Go fire up HL2 at UHD (3840x2160). With a GTX 70, 9you can easily push 200+ FPS with zero problems. The raw pixel output rate means nothing (apart from output interface clock limits). We are nowhere CLOSE to being ROP-limited for any use-case possible with current interfaces (i.e. we can trivially saturate HDMI 2.0, DP1.3, etc with pixels). Will you be running CODBLOPS2016 ultra-turbo-texture-bling-edition in VR? No. But most of the screen-space shader effects that wail on GPUs will not WORK for VR anyway, because you need to render in world-space. Personally, I can confirm the EVE:V Beta runs solidly below 11ms of rendertime on a GTX 980, and with the trivial performance difference (see: every non-synthetic benchmark and most synthetic benchmarks) wit hthe 970 I see absolutely no issue with using EVE:V with a 970 on CV1. For the near-future, SLI/crossfire is a no-go for VR. Trying to retrofit it (as current SLI/crossfire does) will only increase render latency. It will take time for developers to integrate multi-GPU VR rendering into their games, even more time to optimise job dispatch to actually take advantage of it, and even then there is no guarantee that it will scale well if at all. The PCIe bus is too slow to share many interdependent rendering tasks so a lot of work will still need to be duplicated between GPUs just to avoid the bus latency hit.

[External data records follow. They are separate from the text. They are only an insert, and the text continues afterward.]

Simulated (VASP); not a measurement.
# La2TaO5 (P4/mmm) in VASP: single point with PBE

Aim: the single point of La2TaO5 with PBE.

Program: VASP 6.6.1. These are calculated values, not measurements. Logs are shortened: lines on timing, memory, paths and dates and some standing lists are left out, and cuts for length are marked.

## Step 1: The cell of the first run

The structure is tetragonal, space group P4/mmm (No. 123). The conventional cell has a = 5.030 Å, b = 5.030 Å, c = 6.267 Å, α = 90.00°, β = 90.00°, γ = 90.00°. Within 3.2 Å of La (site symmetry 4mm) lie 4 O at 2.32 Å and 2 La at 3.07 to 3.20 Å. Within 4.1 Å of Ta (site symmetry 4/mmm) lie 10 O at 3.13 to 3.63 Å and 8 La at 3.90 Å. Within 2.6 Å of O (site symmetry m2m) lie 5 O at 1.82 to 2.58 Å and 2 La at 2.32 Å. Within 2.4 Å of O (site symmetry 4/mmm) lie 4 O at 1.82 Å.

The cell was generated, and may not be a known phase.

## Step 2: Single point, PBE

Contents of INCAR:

No, because the only 3 games officially announced as of today by Oculus are Valkyrie, Luckys Tale and Rock Band. There are lots of others that have promised to be a launch titles (technolust etc) but there's no official list. Half Life 2 is, to most people, a pretty horrible, nauseating experience. I can play about two minutes before getting pukey. It was never designed for VR, the locomotion and turning make you want to spew, and the scale is all off (you are taller than most of the combine which makes them far less intimating than they should be) Honestly though, anyone just getting into VR to play the games they currently play, but in VR is going to be in for a pukey disappointment. In time, developers will find ways to make FPS etc games work, but right now, my best advice is to stick to games with a well thought out and solidly implemented VR experience. EDIT: As a side note, has anyone got their confirmation emails yet?
There's a list of supported titles with version numbers on wiki. The official supported list aka will work with the minimum specs is the games that are in oculus store. Which is around 20 titles not all of which are games, last I checked the only game id even look at is EVE on there list. VR is not just for games and if that's the only reason your buying it your probably going to be disappointed, more so if your only running the minimum specs and cant play the likes of Elite on VR properly.
Pixel count isn't the end of it. I agree. But it is fairly simple to see the effect of increased resolution in nearly every gfx card review. I'm no expert, and as you alluded, surely VR calls for more and more specialist effects, and to certain extent, surely those effects need to be ran twice over the same object for each eye. Potentially doubling up whatever requirement pre-existed. At the moment you have to take pc gaming at face value. Normally you can turn stuff down to get better performance, and still look better than console gaming. This is not a trend I expect to see disappear. A 970 or 290 seems like a reasonable recommend, based on the specs. Along other lines, I don't expect to play the old games in VR. I do hope though that there is the ability to create a virtual monitor and desk space in VR to play games on.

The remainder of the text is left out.